Fuggetaboutit! The year of our lord 2020 has another ghoulish surprise in store. Last night, the National Weather Service officially declared Tropical Storm Isaias the latest thing Floridians need to worry about. Meteorologist Jim Cantore tweeted this morning that the storm has "many models eventually making it a hurricane," which means he's definitely already packed a duffel bag full of windbreakers and dad caps.
Today, Isaias is over Puerto Rico, where some 400,000 residents suffered through a power outage before the storm even hit. Already, the island is experiencing "small landslides" and widespread flooding, according to the Associated Press.

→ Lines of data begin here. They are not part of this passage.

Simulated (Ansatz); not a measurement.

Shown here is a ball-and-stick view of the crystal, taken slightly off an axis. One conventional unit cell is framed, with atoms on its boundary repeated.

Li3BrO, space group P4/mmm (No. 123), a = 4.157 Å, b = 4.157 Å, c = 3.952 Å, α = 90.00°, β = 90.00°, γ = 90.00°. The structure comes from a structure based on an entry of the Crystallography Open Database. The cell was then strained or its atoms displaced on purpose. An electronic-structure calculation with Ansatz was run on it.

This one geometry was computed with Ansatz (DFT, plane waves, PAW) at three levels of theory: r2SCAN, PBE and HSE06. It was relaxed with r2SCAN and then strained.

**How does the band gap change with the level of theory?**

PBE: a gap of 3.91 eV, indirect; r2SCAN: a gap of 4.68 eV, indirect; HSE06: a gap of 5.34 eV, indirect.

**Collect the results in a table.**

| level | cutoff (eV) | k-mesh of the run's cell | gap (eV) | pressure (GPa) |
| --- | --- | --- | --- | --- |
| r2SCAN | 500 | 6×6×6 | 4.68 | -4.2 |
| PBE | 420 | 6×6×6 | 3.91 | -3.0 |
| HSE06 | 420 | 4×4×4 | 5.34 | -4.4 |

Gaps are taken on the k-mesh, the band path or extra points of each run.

The current forecast says the Dominican Republic, the Bahamas, and Cuba should also prepare for heavy rainfall.
While it's too soon to know whether the storm will hit Florida, the Sunshine State is still in the forecast cone, with Isaias possibly to arrive by Saturday afternoon. The Florida Division of Emergency Management says residents should start making preparations now.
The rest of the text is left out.